Best regards, Valentin
On Fri Aug 01, 2014 at 16:28:12 +0200, Valentin Hauner wrote:
On 06/13/2014 10:01 PM, Adam Lackorzynski wrote:
You should look at the wfq files as those already implement an algorithm that is quite close to EDF
I've found out that Weighted Fair Queuing is used for scheduling network data packets. However, no source I've read through mentions a similarity to EDF.
I'm not sure what all those parameters in sched_context-wfq.cpp mean. Quantum and weight seem clear to me, but what's the semantic of qdw (quantum divided by weight) and dl? Does the latter one stand for deadline? What sense does it make to add quantum/left attributes to a EDF-simliar algorithm?
I wanted to express that it is similar, goes into that direction. I did not want to say that it is there. Yes, dl is meant as a deadline there I think.
Another problem was arising when I tried to compile Fiasco with my EDF scheduler: I've removed the attributes quantum and left from my sched_context-edf.cpp implementation and got this error:
context.cpp:1039:49: error: ‘class Sched_context’ has no member named
‘left’ Obviously, Sched_context needs these parameters, but why? They are used in context.cpp which should be independent of any concrete scheduling algorithm, shouldn't it? There is no quantum in deadline based algorithms.

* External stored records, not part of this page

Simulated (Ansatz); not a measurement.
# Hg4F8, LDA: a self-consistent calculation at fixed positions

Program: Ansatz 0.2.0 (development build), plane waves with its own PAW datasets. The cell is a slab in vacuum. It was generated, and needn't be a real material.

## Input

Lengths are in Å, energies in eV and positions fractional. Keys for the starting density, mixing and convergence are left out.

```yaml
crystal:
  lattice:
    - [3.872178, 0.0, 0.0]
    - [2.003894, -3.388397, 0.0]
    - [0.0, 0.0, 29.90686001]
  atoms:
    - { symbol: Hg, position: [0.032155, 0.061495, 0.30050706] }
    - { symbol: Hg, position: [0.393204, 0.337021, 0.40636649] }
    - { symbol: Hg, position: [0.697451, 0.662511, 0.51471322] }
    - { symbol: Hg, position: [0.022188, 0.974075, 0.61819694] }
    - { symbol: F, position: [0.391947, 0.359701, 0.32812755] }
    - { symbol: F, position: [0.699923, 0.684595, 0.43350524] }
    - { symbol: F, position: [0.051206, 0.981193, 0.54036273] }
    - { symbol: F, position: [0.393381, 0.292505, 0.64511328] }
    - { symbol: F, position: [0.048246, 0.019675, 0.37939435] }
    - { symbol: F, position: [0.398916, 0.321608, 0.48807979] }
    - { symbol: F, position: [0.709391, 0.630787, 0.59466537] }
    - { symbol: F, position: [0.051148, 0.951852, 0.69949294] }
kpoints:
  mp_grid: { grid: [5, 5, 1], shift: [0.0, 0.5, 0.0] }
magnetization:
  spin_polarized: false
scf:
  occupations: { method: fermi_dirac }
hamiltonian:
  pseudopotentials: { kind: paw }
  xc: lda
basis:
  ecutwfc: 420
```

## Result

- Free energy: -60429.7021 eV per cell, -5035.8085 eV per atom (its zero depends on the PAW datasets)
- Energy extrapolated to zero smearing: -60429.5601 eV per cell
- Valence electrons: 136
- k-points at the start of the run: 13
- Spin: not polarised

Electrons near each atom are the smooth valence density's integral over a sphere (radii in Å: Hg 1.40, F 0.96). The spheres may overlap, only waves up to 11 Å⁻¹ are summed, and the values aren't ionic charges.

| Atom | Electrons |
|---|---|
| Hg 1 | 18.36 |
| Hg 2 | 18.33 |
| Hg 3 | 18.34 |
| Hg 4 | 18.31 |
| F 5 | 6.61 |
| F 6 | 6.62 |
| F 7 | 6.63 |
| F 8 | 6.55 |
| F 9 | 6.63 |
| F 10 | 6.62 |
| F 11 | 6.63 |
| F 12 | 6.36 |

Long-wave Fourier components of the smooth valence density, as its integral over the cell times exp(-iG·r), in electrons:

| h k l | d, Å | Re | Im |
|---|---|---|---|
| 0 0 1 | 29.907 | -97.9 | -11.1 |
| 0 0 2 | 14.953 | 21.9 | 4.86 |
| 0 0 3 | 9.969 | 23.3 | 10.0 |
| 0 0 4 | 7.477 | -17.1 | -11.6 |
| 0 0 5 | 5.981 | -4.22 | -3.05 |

Being independent of any specific algorithm also means that the interface between the different algorithms and the generic code is so abstract that any algorithm can be plugged in. Maybe this is not the case, maybe it is. Anyway, left() tells the generic code how long a thread still has time to run. I think you'll also have a value to put in there, at least it should be known at which point in time a reevaluation of the situation should be done. The quantum value is not used in generic code so it seems ok to not supply it.
Adam
Hi,
On 08/05/2014 10:59 PM, Adam Lackorzynski wrote:
Anyway, left() tells the generic code how long a thread still has time to run. I think you'll also have a value to put in there, at least it should be known at which point in time a reevaluation of the situation should be done.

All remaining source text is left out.